Two people familiar with the matter said that PSA Peugeot Citroen is now absolutely free to concentrate on the reported deal with Dongfeng and the French government after the company reached a deal with unions to slash its operating costs.
Unions, representing more than 60% of workers, said yesterday they’d support a proposal to reduce overtime pay and freeze salaries in exchange for investment guarantees and new models to boost capacity utilization.
Peugeot, which reported a first-half operating loss in its automotive unit of 510 million euros, is looking to raise money for development spending and an expansion outside Europe, where demand is at a two-decade low.
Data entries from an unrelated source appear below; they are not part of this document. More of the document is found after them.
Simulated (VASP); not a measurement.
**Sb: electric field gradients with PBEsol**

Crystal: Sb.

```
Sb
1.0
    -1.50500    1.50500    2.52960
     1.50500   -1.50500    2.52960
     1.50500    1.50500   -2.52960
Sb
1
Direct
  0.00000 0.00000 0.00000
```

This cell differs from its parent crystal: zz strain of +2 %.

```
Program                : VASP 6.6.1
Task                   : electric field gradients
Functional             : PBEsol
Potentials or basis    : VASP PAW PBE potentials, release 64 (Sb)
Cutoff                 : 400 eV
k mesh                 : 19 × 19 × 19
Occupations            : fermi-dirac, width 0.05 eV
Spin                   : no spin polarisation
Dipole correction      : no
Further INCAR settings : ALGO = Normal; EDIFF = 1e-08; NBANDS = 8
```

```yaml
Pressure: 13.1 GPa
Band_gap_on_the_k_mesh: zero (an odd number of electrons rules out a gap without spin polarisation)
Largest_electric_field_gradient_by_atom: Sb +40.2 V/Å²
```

The shares have been pretty volatile in recent weeks due to ongoing rumors regarding government participation,” said Sascha Gommel, a Frankfurt-based analyst at Commerzbank AG who recommends selling the stock. “It would be clearly negative if the French government is getting involved because it would dilute the restructuring measures as the government wants to protect jobs in France.”
Peugeot dropped 2.5% to close at 10.54 euros in Paris trading yesterday. The stock has climbed 93% this year, valuing the Paris-based automaker at 3.74 billion euros.
Four of the six main unions, the CFE-CGC, SIA, CFTC and FO, have told Bloomberg they will support the effort to cut labor costs. The CFDT hasn’t made a decision, while the CGT said it wouldn’t back the plan.